Experts' know-how is exported as much as possible in the form of automated tools to enable more efficient use of time and resources which can be better targeted to make reliable estimates instead of mechanical data processing. People think that they have a right to be heard and their opinions and concerns to be acknowledged. Often conflicts in a society occur because some group thinks they were not heard and they cannot influence their own case; then they lose trust. Shared understanding is a systematic method that has been developed and implemented in THL. It offers a channel for citizens to be heard also in this project.
The project implementation is conducted in seven work packages (
WP1. State of art review and inventory of the resources available
Responsible group leader: Prof. Pekka Neittaanmäki (Dep. of Math. Inf. Tech. JYU)

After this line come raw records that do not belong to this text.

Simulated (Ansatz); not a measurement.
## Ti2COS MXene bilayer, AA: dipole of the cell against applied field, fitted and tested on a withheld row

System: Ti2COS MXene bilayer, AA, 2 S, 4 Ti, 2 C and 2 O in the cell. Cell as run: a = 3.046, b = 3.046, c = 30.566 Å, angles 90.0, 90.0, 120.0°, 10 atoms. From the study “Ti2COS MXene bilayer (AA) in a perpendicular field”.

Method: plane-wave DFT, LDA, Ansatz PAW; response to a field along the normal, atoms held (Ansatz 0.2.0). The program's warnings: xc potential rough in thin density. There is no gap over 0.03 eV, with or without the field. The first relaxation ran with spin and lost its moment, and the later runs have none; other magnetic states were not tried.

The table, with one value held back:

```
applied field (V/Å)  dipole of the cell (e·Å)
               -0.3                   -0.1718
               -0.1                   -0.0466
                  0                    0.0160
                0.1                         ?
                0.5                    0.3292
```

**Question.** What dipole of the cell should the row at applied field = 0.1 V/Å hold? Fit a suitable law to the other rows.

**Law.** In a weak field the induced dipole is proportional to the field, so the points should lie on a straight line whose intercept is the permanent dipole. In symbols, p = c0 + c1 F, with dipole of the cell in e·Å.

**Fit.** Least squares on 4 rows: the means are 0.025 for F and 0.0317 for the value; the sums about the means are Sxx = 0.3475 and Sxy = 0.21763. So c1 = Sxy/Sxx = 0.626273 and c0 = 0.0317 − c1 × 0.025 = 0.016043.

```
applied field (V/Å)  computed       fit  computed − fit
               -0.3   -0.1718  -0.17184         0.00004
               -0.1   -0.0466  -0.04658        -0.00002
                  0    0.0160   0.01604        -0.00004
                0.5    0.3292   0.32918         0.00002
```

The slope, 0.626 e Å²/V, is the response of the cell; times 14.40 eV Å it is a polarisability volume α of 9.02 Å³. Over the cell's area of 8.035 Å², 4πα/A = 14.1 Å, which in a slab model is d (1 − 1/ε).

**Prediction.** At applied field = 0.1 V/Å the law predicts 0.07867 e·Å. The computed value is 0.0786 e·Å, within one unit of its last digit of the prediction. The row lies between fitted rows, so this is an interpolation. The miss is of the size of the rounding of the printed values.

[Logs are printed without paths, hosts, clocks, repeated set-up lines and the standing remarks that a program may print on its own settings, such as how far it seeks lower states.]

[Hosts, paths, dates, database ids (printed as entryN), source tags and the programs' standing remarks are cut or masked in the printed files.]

Research Group: Ph.D. Tero Tuovinen, Ph.D. Annemari Soranto
Schedule: M1-M5, M37-M41, (5+5) Linking to: WP2
Description: In this work package we will identify the best practices of available open databases and models. Already publicly available projects, codes, interfaces and modeling frameworks that can help in the realization of Unicorn will be listed and studied. These include domestic databases and modeling environments such as THL’s Opasnet, and international codes such as the Open Modeling Interface, OpenDA data assimilation tools, OpenEarth tools and Earth System Modeling Framework. There are several large scale domestic ICT-networks and projects going on like VALTORI, ENVIBASE. They will be identified and the collaboration will be established when needed.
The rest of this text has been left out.